I’m not sure at what point I broke down and almost cried over the debt that lingered over me, but I’m fairly certain it occurred in the six months between when I graduated and my grace period ended. My husband and I (then boyfriend) had recently purchased a beautiful historic home, and we were ready to start building the “happily ever after”. What we quickly discovered was that between the mortgage, student loan repayment, and basic needs, there wasn’t a lot extra to go around.
While I’ve always been meticulous when it came to money management, I slowly grew to count each dollar and micro-manage every cent. While our joint income grew when I graduated, my husband chose to pursue a nursing degree that required a lot of dedication, and I refused to tack on more loans on top of what we already had. That increase was short lived.
I won’t lie and say it wasn’t stressful. We got engaged and then married (carnival wedding) as frugally as possible with the emphasis on:
- We end up married.
- We have a lot of fun.
Other than a heat index of approximately 150 million degrees, we both had a blast, and at the end of the day, we were married with no wedding debt.
Shortly after, we found out we were pregnant with our first baby, and my financial nerves stressed out more. We both worked, and Steve’s schedule was chaotic. What would we do about daycare? This was no minuscule decision. Even though Ohio has a low cost of living, most daycare centers in the area were a mortgage payment and neither of us would be staying home full time. Thankfully my mom was able to fill the gaps in our schedules and delay formal daycare until later (although there were stresses that came with this, that’s another day and another story), and for that, we’re extremely thankful.

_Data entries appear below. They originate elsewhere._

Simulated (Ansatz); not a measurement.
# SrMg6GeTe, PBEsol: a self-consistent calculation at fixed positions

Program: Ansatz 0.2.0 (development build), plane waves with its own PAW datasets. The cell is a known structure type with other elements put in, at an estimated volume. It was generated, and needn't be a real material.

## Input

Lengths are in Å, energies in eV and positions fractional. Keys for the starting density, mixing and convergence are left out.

As we grew from two to three, my husband and I evaluated our life goals and what we’d like to do. We agreed we wanted to pay off debt and live debt free, but we also realized that our current home didn’t afford us the opportunities we really wanted. We wanted to have land to be able to grow our own food (or at least a portion) and have chickens and other animals. We both agreed we wanted to entertain more, and if at all possible, we wanted to be surrounded by nature. So while we consciously made the decision to pay off debt quickly, we unconsciously sabotaged this while we looked for a new home with land.
Within a year we found our dream home and signed the paperwork, and we became the proud owners of “Our Forever Farm”. All the while, our previous home continued to sit on the market, and a few months later, my husband entered the beginning stages of the nursing program which meant schooling full-time and working less and less.
While writing this I recognize these glaringly obvious issues, and it’s easier to say now we should have waited on purchasing our new home until our previous home had sold. However, we felt it would sell quickly, and we made the mistake of falling in love with the property and emotionally purchasing it. We have paid for these poor decisions to this day figuratively and literally. After several years, we still own both homes and have had several tenants (more on that to come).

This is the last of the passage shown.